(updated 9/14/2018)
Undergraduate
5B Introduction to Museum Studies (session A) - TBA [CANCELLED]
6A Art Survey I: Ancient - Medieval (session A) - Bolli
6B Art Survey II: Renaissance - Baroque (session B) - Mansfield
6C Art Survey III: Modern - Contemporary (session B) - Faust
6E Survey: Arts of Africa, Oceania, and Native North America (session B) - Ogbechie
6F Survey: Architecture and Planning (session A) - White
6G Survey: History of Photography (session B) - McLemore
117F Impressionism and Post-Impressionism (session A) - Garfinkle
136I The City in History (session A) - Chattopadhyay
148A Contemporary Art History: 1960 - 2000 (session B) - McLemore
5B Introduction to Museum Studies (session A)
[CANCELLED]
6A Art Survey I: Ancient - Medieval (session A) MTWR 1230-150 ARTS 1341 Bolli
History of Western art from its origins to the beginnings of the Renaissance.
GE: AREA E, AREA F, EUROPEAN TRADITIONS, WRITING
ENROLLMENT BY DISCUSSION SECTION
6B Art Survey II: Renaissance - Baroque (session B) MTWR 1230-150 ARTS 1341 Mansfield
Renaissance and Baroque art in northern and southern Europe.

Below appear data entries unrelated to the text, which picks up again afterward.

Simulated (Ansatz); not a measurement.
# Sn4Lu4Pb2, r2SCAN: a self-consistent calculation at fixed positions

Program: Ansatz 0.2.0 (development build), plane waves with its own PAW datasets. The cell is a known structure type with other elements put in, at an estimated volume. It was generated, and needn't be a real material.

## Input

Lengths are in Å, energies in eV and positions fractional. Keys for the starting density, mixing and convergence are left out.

GE: AREA E, AREA F, EUROPEAN TRADITIONS, WRITING
ENROLLMENT BY DISCUSSION SECTION
6C Art Survey III: Modern - Contemporary (session B) MTWR 330-445 ARTS 1341 Faust
History of Western art from the eighteenth century to the present.
GE: AREA E, AREA F, EUROPEAN TRADITIONS, WRITING
ENROLLMENT BY DISCUSSION SECTION
6E Survey: Arts of Africa, Oceania, and Native North America (session B) MTWR 930-1050 ARTS 1341 Ogbechie
This course provides a general introduction to the indigenous and contemporary arts of Africa, Oceania, and Native North America. In these vast locales of human culture, we will study how art provides concrete conceptual and visual structures around which social, political, cultural aesthetic and ritual institutions are constructed. The art object, imbued with several meanings, is essential to the human lifecycle, charged with political, economic and spiritual connotations and instrumental to rituals of birth, death and all the stages of transition in between. In such contexts, art operates within spaces of performance and individual art objects are imbued with multiple meanings. We will investigate the historical nature of different art traditions in these cultures and evaluate specific art forms like painting, sculpture, mural painting, textiles and decorative arts, body adornment, masquerade performances, royal/leadership arts, and sacred, secular and vernacular architecture.
GE: AREA F, WORLD CULTURES
ENROLLMENT BY DISCUSSION SECTION
6F Survey: Architecture and Planning (session A) MTWR 930-1050 ARTS 1341 White
This course offers a wide-ranging introduction to architecture and urban design from the earliest human constructions to the middle of the 20th century. The focus is decidedly global in the first half of the course, and more European in the second half. Students will encounter a variety of buildings and cities, but also different ways of understanding and studying them. Student writing assignments will involve the analysis of local architecture and town planning.
GE: AREA F, WRITING
ENROLLMENT BY DISCUSSION SECTION
6G Survey: History of Photography (session B) MTWR 200-320 ARTS 1341 McLemore
A critical survey of nineteenth and twentieth century photography as an art form.
GE: AREA F, WRITING
ENROLLMENT BY DISCUSSION SECTION
117F Impressionism and Post-Impressionism (session A) MTWR 200-320 ARTS 1341 Garfinkle
Prerequisite: not open to freshmen.
Impressionist and Post-Impressionist movement in France from 1863 through the first decade of the twentieth century and the advent of Cubism. Includes the work of Monet, Manet, Degas, Renoir, Pissarro, Van Gogh, Cezanne, Gauguin, and Seurat.
136I The City in History (session A) MTWR 1100-1220 ARTS 1341 Chattopadhyay
Prerequisite: not open to freshmen.
An historical introduction to the ideas and forms of cities with emphasis on modern urbanism. Examination of social theory to understand the role of industrial capitalism and colonialism in shaping the culture of modern cities, the relationship between the city and the country, the phenomena of class, race and ethnic separation.
GE: AREA E, AREA F
148A Contemporary Art History: 1960 - 2000 (session B) MTWR 500-620 ARTS 1341 McLemore
Prerequisite: not open to freshmen.
Study of recent artistic developments from 1960 until 2000. Movements studied include minimalism, conceptual art, earthworks, feminist art, AIDS activism, identity politics, the use of new media and technology (video, digital media) in contemporary art, along with issues related to sexuality and difference.